The world seems like a small place for young adults, thanks to college internships abroad, the Web, and some boomer parents who took their children to Paris as effortlessly as 1950s parents hit the road in a Chevrolet.

While surveys have predicted that Americans plan to spend more on their 2012 vacations than they did last summer, that may not apply to young globetrotters on a budget.

In this 2010 video, Matt Gross, a free-lance travel writer for The New York Times, provides great advice that never gets stale for young adults with far-flung travel horizons.  Gross’s tips amount to more than money savers – he puts forth a travel-spending philosophy:

1.   Set Priorities. “[M]aybe I don’t need to spend that much on the hotel, I don’t need to spend that much on getting there, I don’t need to eat anywhere besides maybe street food …  focusing what your priorities are, is really the way to save money and to avoid blowing it on things that you don’t actually care about,” Gross said.

2.   Food Matters. “[I]n Galicia, in northwestern Spain, they make this octopus … which is really simple, it’s just long, boiled octopus. They boil it perfectly, they slice it up, they drench it in good olive oil, crunchy salt, and pimenton, this sort of smoked chili powder, not spicy, but very smoky, sweet flavor. And I had it with some dark bread in this little bar, and it was just so totally amazing and perfectly cooked that I couldn’t eat octopus again for months and months after that because nothing could possibly be as good as this one thing at this little bar in this little town near the coast.”

3.   Experience Matters More. “[I]f it’s a street stall with a great bowl of noodles, or if it’s a really great restaurant with two Michelin stars up in the mountains that’s totally inaccessible otherwise, those are the things that are important to me, and the price for them is something that I’m willing to pay wherever I go because I want that experience.”

3 Responses to Set Priorities to Limit Travel Spending

  1. I often recommend paying for things like hotels or intermediate flights or trains in advance, which helps you focus on your ‘fixed’ costs and then lets you know that the money you’re carrying is solely for variable expenses. Don’t skip those extras, because they’re the things that you’ll remember and why you spent all of that money to get overseas to begin with.

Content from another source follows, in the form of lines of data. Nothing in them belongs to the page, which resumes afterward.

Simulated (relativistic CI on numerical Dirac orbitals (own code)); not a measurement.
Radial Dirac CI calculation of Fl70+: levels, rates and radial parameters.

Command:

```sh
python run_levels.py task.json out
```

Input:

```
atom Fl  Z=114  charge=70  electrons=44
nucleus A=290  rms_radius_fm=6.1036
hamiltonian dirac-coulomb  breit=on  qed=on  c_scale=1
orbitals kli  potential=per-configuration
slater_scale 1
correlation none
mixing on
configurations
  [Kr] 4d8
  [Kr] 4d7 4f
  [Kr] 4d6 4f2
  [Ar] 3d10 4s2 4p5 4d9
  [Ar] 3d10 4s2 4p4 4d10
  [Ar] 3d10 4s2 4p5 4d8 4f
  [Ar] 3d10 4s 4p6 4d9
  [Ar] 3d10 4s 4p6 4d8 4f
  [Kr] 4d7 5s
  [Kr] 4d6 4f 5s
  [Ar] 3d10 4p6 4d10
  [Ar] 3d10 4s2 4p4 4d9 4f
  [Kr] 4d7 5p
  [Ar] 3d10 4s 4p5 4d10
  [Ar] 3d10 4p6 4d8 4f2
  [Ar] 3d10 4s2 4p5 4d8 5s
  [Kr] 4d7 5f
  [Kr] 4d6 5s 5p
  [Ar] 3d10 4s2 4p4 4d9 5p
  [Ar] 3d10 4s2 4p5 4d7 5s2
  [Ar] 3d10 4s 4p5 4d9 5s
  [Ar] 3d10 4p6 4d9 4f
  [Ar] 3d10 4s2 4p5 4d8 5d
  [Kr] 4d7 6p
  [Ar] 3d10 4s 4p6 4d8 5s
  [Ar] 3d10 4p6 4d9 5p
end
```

  2. I think it is important that [you] find out what your holiday has to look like. Then you can save the money for the things you want to do. But pay the flight and the hotel in advance so you only have to focus on the money you want to spend when you are settled…

  3. martijn says:

    Holidays are to enjoy. The most important thing is that you do the things you like doing. Money is always a difficult point. Be inventive, try to sleep a cheap as possible, order your ticket with a cheap airline, or on the Internet.
    Make sure you have enough money for the fun part of your holiday.